Secretarial States

The problem has always been where to find good help.

Specifically, where can the ruling warlords of Medieval America find enough educated bureaucrats to manage their estates? And how do you keep the bureaucrats from taking over and placing their own children in the Governor's office? Since the warlords are too busy training for war, they can't do it themselves. They usually don't have enough book learning to do more than sign an arrest warrant or tally a body count. In the Forest Zone, the warlords hire celibate churchman to staff the civil service. In the Desert Zone, they raise castrated peasant children for the job. In a few places, however, the warlords train the women from their own familes as secretaries. The women of the nobility usually have enough time on their hands anyway, and it immediately eliminates the problem of divided loyalties if the military and civilian branches of government are husband and wife.

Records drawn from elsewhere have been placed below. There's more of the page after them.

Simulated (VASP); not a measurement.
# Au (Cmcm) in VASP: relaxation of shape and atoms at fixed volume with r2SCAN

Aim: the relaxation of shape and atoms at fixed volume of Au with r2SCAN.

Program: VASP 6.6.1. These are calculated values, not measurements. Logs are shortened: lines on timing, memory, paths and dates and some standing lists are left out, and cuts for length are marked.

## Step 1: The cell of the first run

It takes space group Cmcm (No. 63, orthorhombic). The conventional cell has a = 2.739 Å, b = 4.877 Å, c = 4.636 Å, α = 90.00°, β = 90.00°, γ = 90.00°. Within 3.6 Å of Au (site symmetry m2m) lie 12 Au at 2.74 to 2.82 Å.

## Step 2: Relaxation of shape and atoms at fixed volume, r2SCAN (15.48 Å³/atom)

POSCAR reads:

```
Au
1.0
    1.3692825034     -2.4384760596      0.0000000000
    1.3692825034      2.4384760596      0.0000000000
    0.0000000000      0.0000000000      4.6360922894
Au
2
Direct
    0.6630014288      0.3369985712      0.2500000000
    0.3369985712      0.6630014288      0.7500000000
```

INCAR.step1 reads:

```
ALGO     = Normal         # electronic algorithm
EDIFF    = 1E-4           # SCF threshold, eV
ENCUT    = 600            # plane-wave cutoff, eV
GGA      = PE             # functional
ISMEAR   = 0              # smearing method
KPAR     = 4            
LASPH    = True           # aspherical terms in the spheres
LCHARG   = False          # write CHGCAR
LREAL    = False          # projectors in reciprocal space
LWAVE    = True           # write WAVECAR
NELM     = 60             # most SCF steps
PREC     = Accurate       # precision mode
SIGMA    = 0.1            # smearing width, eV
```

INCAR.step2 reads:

This is such an obviously good solution to the problem that it's a wonder that no one outside of the Medieval Caribbean has tried it, but it's clearly a function of the general status of women in barbarian societies. Although many sociologists believe that any society dominated by men is going to be extremely warlike because men are supposedly more brutal than women, this attitude is probably a mix-up of cause and effect. In an era of chronic warfare, such as the Middle Ages, a nation lives or dies according to its men's ability to fight. Since women have less brute strength than men, they are clearly secondary in importance, and they serve only as domestic labor, breeding stock and trophies to be awarded to the most valiant warriors.

In societies where brute strength is less important, women can aspire toward equality. In the Industrial Era, for example, with machinery doing most of the working (and the killing), it became less necessary to reserve important jobs for men. Similarly, in the subtropical regions, where most of the important crops are grown using hoes rather than ox-drawn plows, men have no monopoly over the food production. Also, as the islands of the Caribbean tend to be populated up to carrying capacity, there is less pressure on women to raise a family, which leaves them free to pursue a career, although this being the Middle Ages, a career usually means menial, manual labor.

It also probably helped that the New Middle Ages emerged from a society that believed that giving women a bit of equality was not entirely ridiculous, and this attitude clung to life here and there.

The secretarial states are matrilineal in family structure; that is, a person tracks descent through his mother's family rather than his father's, and property passes from mother to daughter. (Actually, it passes from father-in-law to son-in-law. Male dominance of society is only moderated, not abandoned, because wars are still fought hand-to-hand.) They are also matrilocal; newlywed couples move into the household of the wife's parents, not the husband's parents. This creates a family in which all the women of the household are blood kin, rather than unrelated strangers, as they would be in a patrilocal society. In fact, it's the various sons-in-law and brothers-in-law who are the strangers in these households.

Matrilinear (and -local) cultures are actually rather common worldwide, and they often arise wherever long-distance war and trade require the men to be absent from their homes for long periods. Rather than leaving the family property in the hands of bickering women from different families (mother-in-law, daughters-in-law, sisters-in-law), matrilinear societies create a cohesive household of kinswomen with a unified family loyalty (mother, daughters, sisters). Because it is necessary for the men of the Caribbean archipelago to go island hopping if they want to perform any useful trading or plundering, they've learned it's best to leave behind a well-ordered matrilinear household.

In most of the cultures of Medieval America, a groom expects his father-in-law to pay him a dowry to offset the expenses of keeping a wife. In the Caribbean, however, the groom pays a bride-price to the father-in-law to offset the cost of adding a son-in-law to the household. This practice incidently helps create an attitude that daughters are valuable commodities to be purchased rather than burdens to be dumped.

Although the secretarial states are for the most part outside of our study area, they have occasionally taken root in some of the southern states of the North American continent, and Louisiana and Florida are pretty much permanently secretarial in their social structure. Men throughout North America therefore consider the men of Louisiana and Florida to be pussy-whipped weenies.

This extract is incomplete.